Jun 3, 2024 7 min read

Breaking Down AI - Exploring Image Classification with Neural Networks

When I started this project is was based on a recommendation from a friend. I didn't know at that time what I was embarking on was a Convolutional Neural Network journey. That is what it ended up being though, to further explore the concept I wrote a companion blog post about CNNs to provide a bit more context and to learn more about them myself.

Full Jupyter Notebook for this post is here:
https://github.com/cskujawa/jupyter-notebooks/blob/main/ML/FullBowl/FullBowl.ipynb

Project Overview

The goal of this project was to build a model capable of classifying images of bowls as either full or empty. The project was implemented using Python in a Jupyter Notebook, leveraging the power of deep learning frameworks like Torch. Here's a step-by-step guide to the process, including detailed notes from the notebook to provide additional context and insights.

Step 1: Setting Up the Environment

Before diving into the code, it was essential to set up the environment. This included installing the necessary libraries and frameworks.

torch: Core library.
torch.utils.data.DataLoader: Utility to load data in batches.
torchvision.datasets: Contains many standard vision datasets.
torchvision.transforms: Common image transformations.
datasets.load_dataset: Function to load datasets from Hugging Face.
ViTFeatureExtractor: A feature extractor for ViT models.

import numpy as np
import tensorflow as tf
from tensorflow.keras.models import Sequential
from tensorflow.keras.layers import Dense, Conv2D, Flatten, MaxPooling2D
from tensorflow.keras.preprocessing.image import ImageDataGenerator
import matplotlib.pyplot as plt
import cv2

Step 2: Preparing the Data

The data preparation phase involved loading and preprocessing the images. This step is crucial as it ensures the data is in the right format for training the model. The images were resized, normalized, and augmented to improve the model's performance and generalization.

Loading and Preprocessing Images

# Load dataset
dataset = load_dataset('training', data_dir='data')

# Split the dataset into training and validation sets
train_test_split = dataset['train'].train_test_split(test_size=0.2)
train_dataset = train_test_split['train']
eval_dataset = train_test_split['test']

# Transform function
def transform(example_batch):
    # Convert images to RGB and apply feature extraction
    images = [image.convert("RGB") for image in example_batch['image']]
    inputs = feature_extractor(images, return_tensors='pt')
    inputs['labels'] = example_batch['label']
    return inputs

# Apply transformations to datasets
train_dataset.set_transform(transform)
eval_dataset.set_transform(transform)

Step 3: Load the ViT model

This phase is where we load the pre-trained Vision Transformer (ViT) model and its corresponding feature extractor from Hugging Face. It prepares the model for image classification tasks with the specified number of output labels.

Libraries:

ViTForImageClassification: Model class for Vision Transformer.
from_pretrained: Loads a pre-trained model from Hugging Face's model hub.
num_labels: Number of output labels.
ignore_mismatched_sizes: Useful for fine-tuning a model with different input sizes.

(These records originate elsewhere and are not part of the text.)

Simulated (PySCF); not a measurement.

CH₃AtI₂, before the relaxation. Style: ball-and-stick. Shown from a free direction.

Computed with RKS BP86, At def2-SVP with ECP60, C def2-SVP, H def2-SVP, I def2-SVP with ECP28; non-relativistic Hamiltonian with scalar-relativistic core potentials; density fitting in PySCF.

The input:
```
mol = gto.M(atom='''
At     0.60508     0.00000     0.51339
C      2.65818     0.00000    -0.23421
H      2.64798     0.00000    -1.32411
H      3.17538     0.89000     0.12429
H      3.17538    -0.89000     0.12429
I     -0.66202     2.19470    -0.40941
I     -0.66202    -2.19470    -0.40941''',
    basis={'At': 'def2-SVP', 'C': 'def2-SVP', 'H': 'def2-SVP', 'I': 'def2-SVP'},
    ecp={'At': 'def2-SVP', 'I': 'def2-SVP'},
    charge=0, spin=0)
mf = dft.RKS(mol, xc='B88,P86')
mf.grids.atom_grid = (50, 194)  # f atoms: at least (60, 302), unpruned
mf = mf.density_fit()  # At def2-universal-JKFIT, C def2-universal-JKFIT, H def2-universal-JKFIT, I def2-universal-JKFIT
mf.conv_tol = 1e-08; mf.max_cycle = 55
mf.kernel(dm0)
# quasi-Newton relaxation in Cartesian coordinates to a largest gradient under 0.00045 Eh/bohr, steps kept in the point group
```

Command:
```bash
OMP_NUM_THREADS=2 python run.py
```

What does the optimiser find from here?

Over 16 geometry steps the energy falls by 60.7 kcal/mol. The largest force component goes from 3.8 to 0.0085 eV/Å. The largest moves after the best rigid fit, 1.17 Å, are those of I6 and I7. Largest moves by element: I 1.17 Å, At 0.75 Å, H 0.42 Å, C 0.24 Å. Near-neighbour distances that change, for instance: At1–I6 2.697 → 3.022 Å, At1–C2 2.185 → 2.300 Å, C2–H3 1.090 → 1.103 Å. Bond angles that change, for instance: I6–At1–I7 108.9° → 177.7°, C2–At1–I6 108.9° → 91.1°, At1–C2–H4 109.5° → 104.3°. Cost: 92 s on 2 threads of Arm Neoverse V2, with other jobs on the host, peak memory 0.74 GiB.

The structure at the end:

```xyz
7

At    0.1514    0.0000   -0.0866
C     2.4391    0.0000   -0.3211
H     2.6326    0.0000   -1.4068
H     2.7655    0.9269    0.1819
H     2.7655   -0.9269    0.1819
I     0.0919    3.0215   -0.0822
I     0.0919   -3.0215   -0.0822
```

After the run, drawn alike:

model = ViTForImageClassification.from_pretrained('google/vit-base-patch16-224', num_labels=2, ignore_mismatched_sizes=True)

training_args = TrainingArguments(
    output_dir='./results',
    per_device_train_batch_size=8,
    per_device_eval_batch_size=8,
    num_train_epochs=3,
    evaluation_strategy="epoch",
    save_strategy="epoch",
    logging_dir='./logs',
)

Step 4: Training the Model

Training the model involved feeding it the prepared images and letting it learn the distinguishing features of full and empty bowls. This was done over multiple epochs, with the model's performance being evaluated on a validation set.

Set up optimizer and learning rate scheduler

This block sets up the optimizer and learning rate scheduler for training the model. The optimizer updates the model parameters to minimize the loss function, while the learning rate scheduler adjusts the learning rate during training to improve performance.

Libraries:

AdamW: Optimizer with weight decay fix, recommended for transformers.
get_scheduler: Utility to get a learning rate scheduler.
tqdm.auto.tqdm: Progress bar library.

from transformers import AdamW, get_scheduler
from tqdm.auto import tqdm

optimizer = AdamW(model.parameters(), lr=5e-5)

num_epochs = 3
num_training_steps = num_epochs * len(train_loader)
lr_scheduler = get_scheduler(
    name="linear", optimizer=optimizer, num_warmup_steps=0, num_training_steps=num_training_steps
)

progress_bar = tqdm(range(num_training_steps))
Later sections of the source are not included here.